Matthew Moore: The story of the Little Rock Nine and the integration of Central High School is well documented and told in history textbooks inside and out of Arkansas. But two years prior, in 1955, another school district in Arkansas became one of the first African American schools in the United States to fully integrate.
Hoxie, Arkansas, in northeast Arkansas, is now the home of a museum commemorating that integration, and it’s scheduled to open this Saturday, Jan. 24. Marty Scarbrough, with our partner station KASU in Jonesboro, spoke with Ethel Tompkins, president of the museum board and a student who integrated the school in 1955.
Tompkins says after Brown v. Board of Education made segregated education unconstitutional, two schools decided to integrate right away.

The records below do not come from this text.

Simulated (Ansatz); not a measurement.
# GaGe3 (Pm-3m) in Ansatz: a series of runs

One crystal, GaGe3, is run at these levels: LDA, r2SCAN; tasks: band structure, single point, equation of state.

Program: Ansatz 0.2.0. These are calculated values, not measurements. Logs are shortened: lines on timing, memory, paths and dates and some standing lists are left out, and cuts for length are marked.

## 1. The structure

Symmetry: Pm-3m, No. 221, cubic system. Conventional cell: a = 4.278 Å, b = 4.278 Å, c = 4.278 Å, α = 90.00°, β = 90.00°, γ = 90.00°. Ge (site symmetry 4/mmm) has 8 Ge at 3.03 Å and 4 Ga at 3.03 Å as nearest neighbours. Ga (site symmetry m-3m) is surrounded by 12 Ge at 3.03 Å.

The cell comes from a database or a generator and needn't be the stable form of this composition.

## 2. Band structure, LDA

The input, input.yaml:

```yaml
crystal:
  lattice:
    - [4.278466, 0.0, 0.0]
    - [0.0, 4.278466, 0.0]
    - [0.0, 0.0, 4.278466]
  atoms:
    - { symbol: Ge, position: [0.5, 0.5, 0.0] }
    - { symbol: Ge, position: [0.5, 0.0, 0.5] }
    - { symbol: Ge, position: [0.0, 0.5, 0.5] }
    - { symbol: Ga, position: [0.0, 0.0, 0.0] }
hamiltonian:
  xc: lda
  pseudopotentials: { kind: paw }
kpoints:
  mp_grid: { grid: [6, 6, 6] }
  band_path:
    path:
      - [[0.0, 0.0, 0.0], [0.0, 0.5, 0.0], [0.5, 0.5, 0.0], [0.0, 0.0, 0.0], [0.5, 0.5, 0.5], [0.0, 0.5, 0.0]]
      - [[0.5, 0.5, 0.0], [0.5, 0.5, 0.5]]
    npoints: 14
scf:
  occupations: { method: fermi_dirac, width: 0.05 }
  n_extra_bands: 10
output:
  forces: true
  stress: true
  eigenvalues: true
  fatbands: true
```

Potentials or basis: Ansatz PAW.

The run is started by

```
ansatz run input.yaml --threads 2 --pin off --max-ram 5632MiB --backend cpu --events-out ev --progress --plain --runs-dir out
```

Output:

Ethel Tompkins: They were Charleston and Fayetteville. They integrated theirs rather quietly. However, when the Hoxie school board decided to do their integration, everything went smoothly until Life magazine came along and did a pictorial history of the integration, showing that the kids were getting along peacefully, played together. In the beginning, everything was fine.
About a week after that magazine went on the stands, several anti-integration groups, the White Citizens Council and a couple of others got together and decided that they would come to Hoxie to disrupt the integration process. So that was the beginning of the little bit of dissension that we had.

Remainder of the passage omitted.